I don't write larger think-pieces on the markets all that often. The main thrust of my writing for Real Money is on individual stocks.
But believe it or not, the broad market averages are sometimes harder to address as you have 30 or 100 or 500 or even 2,000 stocks doing different things. It is not all that hard to look at 30 stocks and see how many are in uptrends or downtrends and make 30 forecasts. When you look at 500 stocks, it's another story.
Some indices are weighted by price or by capitalization and weak stocks can be dropped from the index giving it an upward bias. Remember the stocks that were dropped from the DJIA in the wake of the financial crisis?
Nevertheless, let's try to address the second half of 2019.
One of the longer-term indicators I have used over the years are moving average envelopes, around the 12-month moving average. Generally, I start with envelopes that are 12.5% above and 12.5% below, and do some "adjusting" to get envelopes that seem to work.
In this chart of the S&P 500 with envelopes, below, we can see how these bands have captured most of the price action and moves outside of the bands have been short-lived. The S&P 500 is currently above the envelope, so history suggests that prices will most likely be moving sideways or lower toward the 12-month moving average line or even the lower band in the months ahead.
The summer doldrums is something that has plagued sailors near the equator for centuries. I remember learning about the doldrums when my wife and I took a cruise around the Galapagos.
The summer doldrums on Wall Street refers to the slow or anemic trading volume starting around the Memorial Day weekend. May is the start of what many, including my friend Jeff Hirsch, have labeled the worst six months of the year. This year I would not be surprised to see the broader averages weaken until the early part of October with a "retest" in December, which reminds me of the 1973-'74 bear market and bottom in the fourth quarter of 1974.
Many technical analysts use various advance-decline lines to track the averages and to look for divergences between the broad list of stocks and the relatively narrow averages.
In this advance-decline line of the Nasdaq, below, we can see that the line peaked in April/May and broke below the March low. Most market forecasters stick to the New York Stock Exchange advance-decline line, but in this particular market cycle, I think the Nasdaq is the market to follow with all the new technology companies.
The NYSE advance-decline line, below, is stronger but it has been losing momentum (lower panel).
Looking at lots of individuals stocks can give you a feel for the broad market. Looking at the eleven sectors is another way.
My quick and dirty chart analysis showed only Consumer Staples Select Sector SPDR Fund (XLP) , Utilities Select Sector SPDR Fund (XLU) , Real Estate Select Sector SPDR Fund (XLRE) and Health Care Select Sector SPDR Fund (XLV) made new highs for the move up in June. In my opinion, it takes six or seven sectors to rally strongly to tell me that the bull is really in charge. I think the bull is on a summer holiday.

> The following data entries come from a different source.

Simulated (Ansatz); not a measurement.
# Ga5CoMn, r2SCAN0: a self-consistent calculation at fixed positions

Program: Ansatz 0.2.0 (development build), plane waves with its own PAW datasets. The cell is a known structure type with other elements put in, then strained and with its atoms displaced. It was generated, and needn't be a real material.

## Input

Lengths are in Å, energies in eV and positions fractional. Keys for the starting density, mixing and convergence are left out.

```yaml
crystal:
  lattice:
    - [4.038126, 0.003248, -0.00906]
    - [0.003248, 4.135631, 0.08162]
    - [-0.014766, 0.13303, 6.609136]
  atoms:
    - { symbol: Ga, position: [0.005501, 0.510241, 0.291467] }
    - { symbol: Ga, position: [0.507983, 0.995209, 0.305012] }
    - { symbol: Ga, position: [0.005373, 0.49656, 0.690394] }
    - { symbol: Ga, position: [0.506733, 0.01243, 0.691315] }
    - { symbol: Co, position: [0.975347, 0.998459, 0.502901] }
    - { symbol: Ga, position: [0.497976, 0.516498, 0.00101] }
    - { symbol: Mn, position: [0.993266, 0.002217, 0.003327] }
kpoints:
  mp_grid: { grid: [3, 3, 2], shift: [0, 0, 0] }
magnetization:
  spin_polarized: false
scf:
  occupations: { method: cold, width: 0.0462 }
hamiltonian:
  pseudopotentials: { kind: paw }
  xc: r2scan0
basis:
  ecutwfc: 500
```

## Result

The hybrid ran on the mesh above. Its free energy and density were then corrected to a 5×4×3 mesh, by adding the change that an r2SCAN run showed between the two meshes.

My teacher and mentor Ralph Acampora, CMT, taught me about Dow Theory in the spring of 1974. The Dow Jones industrial average briefly made a new high for the move up, but it did not break the October zenith, in the chart below, while the DJT has diverged. This is not what Charles Henry Dow would call a bullish signal.
While many consider gold a relic and not a meaningful indicator or even an asset class, I think its recent upside breakout is telling us something important about where we want to be invested right now.
Back in the 1920s it was probably right to watch the stock market in England for clues to our markets. Today I think it is China. The iShares MSCI China ETF (MCHI) shows a weak pattern, in my opinion.
The study of technical analysis or the investment approach called TA does not have a real firm body of knowledge like fundamental analysis. What I think are important indicators may not be what others think are important. Not unlike two accomplished doctors looking at the same MRI or X-ray and coming to two different conclusions.
Right now I would take a bearish stance on the equity market until early October.